• Saturday, March 01, 2025

HEADLINE STORY

Jagtar Singh Johal, the Scottish Sikh in Indian prison, urges PM Truss to show ‘more guts’ to secure his release

This photo taken on November 24, 2017, shows British Sikh man Jagtar Singh Johal (C) being escorted to a court in Ludhiana in India’s northern Punjab state. (Photo by SHAMMI MEHRA/AFP via Getty Images)

By: Shubham Ghosh

Jagtar Singh Johal, a Scottish Sikh individual imprisoned in India, has written to new British prime minister Liz Truss urging her to show “more guts” than his predecessors on his detention.

Johal, accused of conspiracy to murder and being part of a terror group, has been detained for almost five years now without trial.

His note, a handwritten one, was released by human rights body Reprieve, BBC reported, adding that it could not verify it independently.

The British government had said earlier that it has raised this matter with its Indian counterpart consistently.

Johal congratulated Truss on becoming the prime minister in the note and hoped that his “freedom will not be traded in return” for growing business links between the UK and India. He also mentioned the case of another British man held in the same Tihar prison in Delhi.

“I hope you show more guts than your predecessors when it comes to addressing the issue of UK citizens languishing in Indian prisons for years without trial,” Johal wrote.

He called his case “highly political motivated” and urged Truss, who took charge on Tuesday (6) to succeed Boris Johnson, to “make a stand and act” to ensure his release.

“Otherwise,” the note said, “as is evident with cases of Sikh political prisoners and minorities in India, decades can pass waiting for justice.”
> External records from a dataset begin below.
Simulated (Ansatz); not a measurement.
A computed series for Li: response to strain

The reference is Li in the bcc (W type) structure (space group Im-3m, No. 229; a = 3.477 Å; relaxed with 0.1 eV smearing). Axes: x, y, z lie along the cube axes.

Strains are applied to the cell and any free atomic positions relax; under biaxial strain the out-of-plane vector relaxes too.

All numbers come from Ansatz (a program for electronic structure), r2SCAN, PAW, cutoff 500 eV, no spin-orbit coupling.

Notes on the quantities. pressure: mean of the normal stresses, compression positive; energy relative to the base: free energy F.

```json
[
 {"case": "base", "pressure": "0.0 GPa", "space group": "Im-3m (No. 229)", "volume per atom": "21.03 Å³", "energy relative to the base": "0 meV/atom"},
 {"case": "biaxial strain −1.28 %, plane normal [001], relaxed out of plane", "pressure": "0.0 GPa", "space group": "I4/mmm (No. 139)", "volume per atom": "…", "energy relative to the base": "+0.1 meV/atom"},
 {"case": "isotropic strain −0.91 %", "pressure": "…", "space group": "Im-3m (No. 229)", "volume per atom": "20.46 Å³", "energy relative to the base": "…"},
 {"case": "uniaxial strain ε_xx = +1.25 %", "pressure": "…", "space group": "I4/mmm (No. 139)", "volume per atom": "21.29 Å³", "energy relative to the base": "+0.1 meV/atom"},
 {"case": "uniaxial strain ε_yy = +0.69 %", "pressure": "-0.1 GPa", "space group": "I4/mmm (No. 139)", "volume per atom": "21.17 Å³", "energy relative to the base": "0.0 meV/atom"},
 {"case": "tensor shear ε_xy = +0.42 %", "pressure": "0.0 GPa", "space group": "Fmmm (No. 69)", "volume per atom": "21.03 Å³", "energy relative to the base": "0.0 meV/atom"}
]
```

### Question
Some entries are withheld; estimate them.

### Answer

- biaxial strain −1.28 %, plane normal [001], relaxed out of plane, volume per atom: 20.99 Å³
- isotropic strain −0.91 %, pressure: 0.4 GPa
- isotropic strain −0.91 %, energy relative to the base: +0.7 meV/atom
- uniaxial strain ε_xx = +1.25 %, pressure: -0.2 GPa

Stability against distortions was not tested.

He also mentioned Truss’s successful efforts in freeing Nazanin Zaghari-Ratcliffe and another British hostage from Iranian prison.

Johal, who is from Dumbarton, was arrested in the northern Indian state of Punjab in November 2017, two weeks after his marriage.

He is accused by the Indian authorities of being part of a terror plot which carried out the killings of some prominent right-wing religious figures.

Mr Johal was arrested in India’s northern Punjab region in November 2017 two weeks after his wedding.

He is accused by the Indian government of being part of a terrorist plot which carried out the murders of prominent right-wing religious figures in Spring 2017.

His family alleged that Johal has been targeted because of his activism in documenting the persecution of Sikhs in Punjab in the early 1980s.

Johal has written another note before in which he alleged that he was tortured in the early days of his detention and forced to sign a blank confession statement. The Indian authorities, however, denied the claims.

The United Nations’ Working Group on Arbitrary Detention said earlier this year that Johal should be given an immediate release. The body called his detention arbitrary and unlawful under international law.

In August, BBC reported that Johal was suing the UK government after Reprieve alleged that British intelligence services gave information to their Indian counterparts and it led to his detention and torture.

Truss had met Johal’s brother Gurpreet Singh Johal and member of parliament Martin Docherty-Hughes earlier this year when she was the foreign secretary.